Thanks for your own efforts to raise awareness. And as I just argued in a companion post re this over at Progressive History, there’s also the issue of trying to cite a moving target. If you quote text that is always changing, it can backfire on you. People will look up what’s there and say that’s not what YOU said, even though you may have quoted accurately at that point in time. A newspaper article or a book, once published, has the same text over time. Wikipedia does not. So it can really harm the citers credibility.
I just quoted this section of your piece over at PH:
EXACTLY.
You are ignoring how easy it is to correct misinformation on Wikipedia. The gatekeepers of “real” encyclopedias are, for example, still struggling to incorporate the cultural and scientific contributions of women and minorities into their products, which is not surprising considering the extremely narrow socioeconomic background of print encyclopedia editorial boards. Wikipedia, on the other hand, doesn’t have that problem built into its very structure the way Britannica does.
Errors, omissions, and outright misinformation in print encyclopedias, by comparison, tend to be preserved and enshrined in the traditions of the inherently conservative academic community. Print encyclopedias have an additional incentive to avoid full and factual reporting because they must avoid at all costs alienating the institutions that are their primary customers.

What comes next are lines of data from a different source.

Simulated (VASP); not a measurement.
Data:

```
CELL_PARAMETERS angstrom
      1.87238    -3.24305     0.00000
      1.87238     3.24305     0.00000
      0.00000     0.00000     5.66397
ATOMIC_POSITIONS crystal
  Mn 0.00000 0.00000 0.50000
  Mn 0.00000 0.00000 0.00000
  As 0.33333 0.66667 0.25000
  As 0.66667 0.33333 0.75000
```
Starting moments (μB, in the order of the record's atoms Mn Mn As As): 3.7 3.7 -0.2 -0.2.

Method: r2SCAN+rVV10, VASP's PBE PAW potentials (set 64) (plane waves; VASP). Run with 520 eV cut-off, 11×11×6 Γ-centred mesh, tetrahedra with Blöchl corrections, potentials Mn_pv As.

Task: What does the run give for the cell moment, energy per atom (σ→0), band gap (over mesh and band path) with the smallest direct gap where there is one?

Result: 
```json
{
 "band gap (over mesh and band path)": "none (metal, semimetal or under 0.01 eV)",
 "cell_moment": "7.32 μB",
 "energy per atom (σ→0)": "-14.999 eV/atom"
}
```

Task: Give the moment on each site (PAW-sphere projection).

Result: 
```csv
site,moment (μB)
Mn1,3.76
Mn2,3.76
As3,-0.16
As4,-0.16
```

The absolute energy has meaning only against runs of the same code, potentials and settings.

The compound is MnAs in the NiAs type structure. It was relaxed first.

It often seems that most of the complaints about Wikipedia come from intellectual elitists who are deeply annoyed by the intrusion of people they perceive as rabble into the hallowed grounds of encyclopedia making. Most of their complaints tend to be unfounded — more than one study has found the error rate in Wikipedia to be equal to or lower than the error rate in Britannica — or, as in this case, paranoid to the point of just being plain weird. How does being editable (and correctable) by anyone make Wikipedia a more likely tool of misinformation than Britannica, which is the private property of a Swiss billionaire?
No I’m not ignoring how easy it is to “correct.”
I corrected an article a few months ago. Not once, but a few times. Someone else kept “correcting” (I should spell that, more appropriately, “corrupting”) it back.
It became an issue of who had more time – the person wanting to insert disinformation, or the person wanting to correct it. Guess who won? Not me.
That’s the same complaint I’ve heard from the last several people I’ve seen denouncing Wikipedia. Please be the exception to the rule and provide details.
It was an article on the JFK assassination. I don’t remember the specific edits as this was some time last year. But it was very frustrating, because my edits were minor, factual, and essential.
according to whom?
Ah, Ed J, the guy who always shows up to remind us Oswald acted alone whenever the JFK assassinatoin is mentioned. Are you the resident babysitter for this issue?
As I’ve told you – I have no intention of getting into a JFK debate here or anywhere – I did my time in alt.jfk.conspiracy for years. You can go look for a fight elsewhere.
Btw – any comparison to EB is unwarranted. No reputable school allows students to cite from EB for papers anyway, so it doesn’t matter which is more accurate. The point is, should citations to Wikipedia be allowed? I argue strongly, from personal experience as well as the informed opinion of professors around the world, no.
The fact that this debate exists in the first place is only because people don’t understand what an encyclopedia is, and because a small number of people who either make money or derive prestige from selling “authoritative” information are deeply annoyed by what they perceive as an incursion upon their turf.
No kidding. But guess what? No encyclopedia is an authoritative source of anything. By definition, an encyclopedia is a collection of brief subject overviews, any of which might condense hundreds or thousands of actual authoritative sources into a handful of paragraphs.
Anyone who is using an encyclopedia as a cited source above the high school level desperately, desperately needs to learn some research skills. That applies equally to the error-prone Wikipedia and to the even more error-prone Britannica.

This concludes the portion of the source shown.